Turkish PM told to take back Xinjiang genocide remark
An official Chinese newspaper urged Turkish Prime Minister Tayyip Erdogan on Tuesday to take back remarks that genocide was being committed in China's Muslim region of Xinjiang, where rioting left at least 184 dead, Reuters reported.
In Xinjiang's worst ethnic violence in decades, Uighurs attacked Han Chinese, the country's predominant ethnic group, in regional capital Urumqi on July 5 after police tried to break up a protest against fatal attacks on Uighur workers at a factory in south China.
Han Chinese launched revenge attacks two days later.

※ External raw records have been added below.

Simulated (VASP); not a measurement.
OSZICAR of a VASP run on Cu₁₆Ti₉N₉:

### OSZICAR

In an editorial headlined "Don't twist facts", the English-language China Daily said the fact that 137 of the 184 victims were Han Chinese "speaks volumes for the nature of the event".
The death toll included 46 Uighurs, a Turkic people who are largely Muslim and share linguistic and cultural bonds with Central Asia.
The newspaper urged Erdogan to "take back his remarks ... which constitute interference in China's internal affairs".
More than 1,600 people were wounded and more than 1,000 detained in an ensuing crackdown.
In comments broadcast live on NTV television last Friday, Erdogan told reporters: "The incidents in China are, simply put, a genocide. There's no point in interpreting this otherwise."
He called Chinese authorities to intervene to prevent more deaths.
Turkish nationalists see Xinjiang as the easternmost frontier of Turkic ethnicity. Thousands of Uighurs live in Turkey.
Turkey has sought to boost ties with China, the world's third-biggest economy. President Abdullah Gul last month became the first Turkish president to visit China in 15 years, signing $1.5 billion worth of trade deals, according to Turkish media.
Gul also visited Xinjiang during his trip.